What do credit card reward points have to do with family law?

On Behalf of | Mar 18, 2019 | Family Law |

One of the most difficult and tricky parts of divorce is dealing with property division. Alabama couples have to tackle big decisions, like what to do with the marital house and how to handle retirement savings. These seemingly big decisions can often overshadow less obvious property that count as marital property under family law, including things like credit card reward points.

Whether the rewards are worth cash back on groceries or points toward air travel, credit card reward points have value. If these reward points were earned during the course of a marriage, then barring a prenuptial agreement or other extenuating circumstances, they are considered marital property. The points might be separate property if one person can demonstrate that they opened the card and earned the related reward points before getting married.

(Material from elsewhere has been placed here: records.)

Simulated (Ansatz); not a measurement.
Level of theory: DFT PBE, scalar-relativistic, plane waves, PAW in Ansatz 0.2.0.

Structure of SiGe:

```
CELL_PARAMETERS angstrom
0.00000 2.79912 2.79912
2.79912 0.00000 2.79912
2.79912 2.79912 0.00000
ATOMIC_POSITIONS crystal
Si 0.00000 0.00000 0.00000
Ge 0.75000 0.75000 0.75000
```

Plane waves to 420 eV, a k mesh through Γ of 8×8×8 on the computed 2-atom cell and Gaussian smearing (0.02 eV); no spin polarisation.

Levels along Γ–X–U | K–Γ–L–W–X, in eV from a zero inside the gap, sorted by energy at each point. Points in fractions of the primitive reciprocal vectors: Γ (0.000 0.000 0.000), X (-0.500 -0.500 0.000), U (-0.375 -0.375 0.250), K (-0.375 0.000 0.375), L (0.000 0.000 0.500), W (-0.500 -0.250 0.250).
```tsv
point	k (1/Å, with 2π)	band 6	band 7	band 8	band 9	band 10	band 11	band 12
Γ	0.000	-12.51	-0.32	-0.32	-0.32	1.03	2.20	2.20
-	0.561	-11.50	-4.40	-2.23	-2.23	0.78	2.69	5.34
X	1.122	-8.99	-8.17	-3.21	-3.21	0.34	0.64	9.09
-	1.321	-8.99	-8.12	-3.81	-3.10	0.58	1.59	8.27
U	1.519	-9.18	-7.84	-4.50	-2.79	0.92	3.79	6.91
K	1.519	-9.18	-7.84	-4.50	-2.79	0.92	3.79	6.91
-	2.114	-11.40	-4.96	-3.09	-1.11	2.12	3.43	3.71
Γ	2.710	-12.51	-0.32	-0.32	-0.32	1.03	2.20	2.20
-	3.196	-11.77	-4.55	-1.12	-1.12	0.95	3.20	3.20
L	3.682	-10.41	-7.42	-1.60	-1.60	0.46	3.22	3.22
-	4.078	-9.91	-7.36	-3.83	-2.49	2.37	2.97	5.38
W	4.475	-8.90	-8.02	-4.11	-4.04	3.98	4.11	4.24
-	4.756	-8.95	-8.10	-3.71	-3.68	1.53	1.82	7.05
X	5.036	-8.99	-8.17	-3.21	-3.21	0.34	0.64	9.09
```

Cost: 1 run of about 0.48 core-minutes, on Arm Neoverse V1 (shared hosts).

Once a couple has figured out which reward points are marital property, they need to determine their cash value. Credit card companies do not always provide the cash value of the points, so it might take some time to establish the cash value, which will likely vary from card to card. Understanding the cash value of the points will help couples ensure that they split their property as equitably — or fairly — as possible. Before making any final decisions couples should be sure to research whether it is even possible to transfer points from one account to another and, if so, if there is an associated fee.

Deciding who gets what is often trickier than many couples expect it to be. People often envision property division as deciding who gets the house and the car and not much else. In reality, couples have to address even seemingly unimportant property, like credit card reward points and more. This can be overwhelming and even exhausting, but an experienced family law attorney might be able to provide valuable insight to those who are struggling with the process.